Professor Culver has led digitization projects of collections housed in the Institute on World War II and the Human Experience related to the Asia-Pacific War (1937-1945) and its aftermath, including archiving the Oliver L. Austin Photographic Collection, which features scenes of Japan under the Allied Occupation from the viewpoint of an ornithologist working for SCAP who circulated in aristocratic Japanese circles. As Curator of the Oliver L. Austin Photographic Collection, Dr. Culver worked with the National Shôwa Museum in Tokyo to set up the March-May 2018 exhibit "A Journey Towards Hope: Slides of Early Postwar Japan from the Florida State University Archives." More than 44,000 people visited the exhibit, the second largest number for 2018. For more information, see: https://www.showakan.go.jp/events/kikakuten/past/past180310.html.

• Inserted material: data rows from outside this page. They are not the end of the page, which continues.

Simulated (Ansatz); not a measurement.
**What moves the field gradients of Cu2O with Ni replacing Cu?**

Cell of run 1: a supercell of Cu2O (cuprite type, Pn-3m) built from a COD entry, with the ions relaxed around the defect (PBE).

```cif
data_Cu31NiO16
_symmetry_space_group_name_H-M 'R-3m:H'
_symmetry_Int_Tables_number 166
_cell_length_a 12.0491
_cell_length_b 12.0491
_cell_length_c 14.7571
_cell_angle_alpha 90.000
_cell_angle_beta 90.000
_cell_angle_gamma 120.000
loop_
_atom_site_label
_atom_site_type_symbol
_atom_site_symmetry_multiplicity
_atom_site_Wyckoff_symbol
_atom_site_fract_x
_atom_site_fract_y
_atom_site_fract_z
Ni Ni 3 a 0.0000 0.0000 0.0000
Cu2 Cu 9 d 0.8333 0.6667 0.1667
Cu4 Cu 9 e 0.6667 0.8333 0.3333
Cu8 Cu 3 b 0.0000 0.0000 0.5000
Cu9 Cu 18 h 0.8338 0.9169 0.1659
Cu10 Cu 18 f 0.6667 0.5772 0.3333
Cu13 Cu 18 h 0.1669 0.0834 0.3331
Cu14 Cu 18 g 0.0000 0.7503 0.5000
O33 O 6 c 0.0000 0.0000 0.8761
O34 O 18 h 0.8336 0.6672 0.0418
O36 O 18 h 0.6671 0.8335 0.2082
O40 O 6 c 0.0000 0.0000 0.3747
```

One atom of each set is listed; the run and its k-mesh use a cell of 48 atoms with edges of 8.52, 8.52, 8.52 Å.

Dr. Culver has received grants and fellowships from the Japan Foundation (Faculty Research Fellowship, Book Subvention), Association for Asian Studies (China and Inner Asia Council/Northeast Asia Council Research Grants, First Book Subvention), Institute for Advanced Study (Visitor Affiliation), D. Kim Foundation for the History of Science and Technology (Research Grant), Kajima Foundation (Book Subvention), and USIIE (Fulbright). In Fall 2019, she received a fully-funded sabbatical from Florida State University. In 2013, Dr. Culver was awarded the William F. Sibley Memorial Translation Prize for translating into English a Japanese leftwing writer's story about Korean independence activists in the 1920s. She regularly presents papers at international and national conferences and invited lectures, most recently at Sophia University (Tokyo), Virginia Military Institute (VMI) and Princeton University.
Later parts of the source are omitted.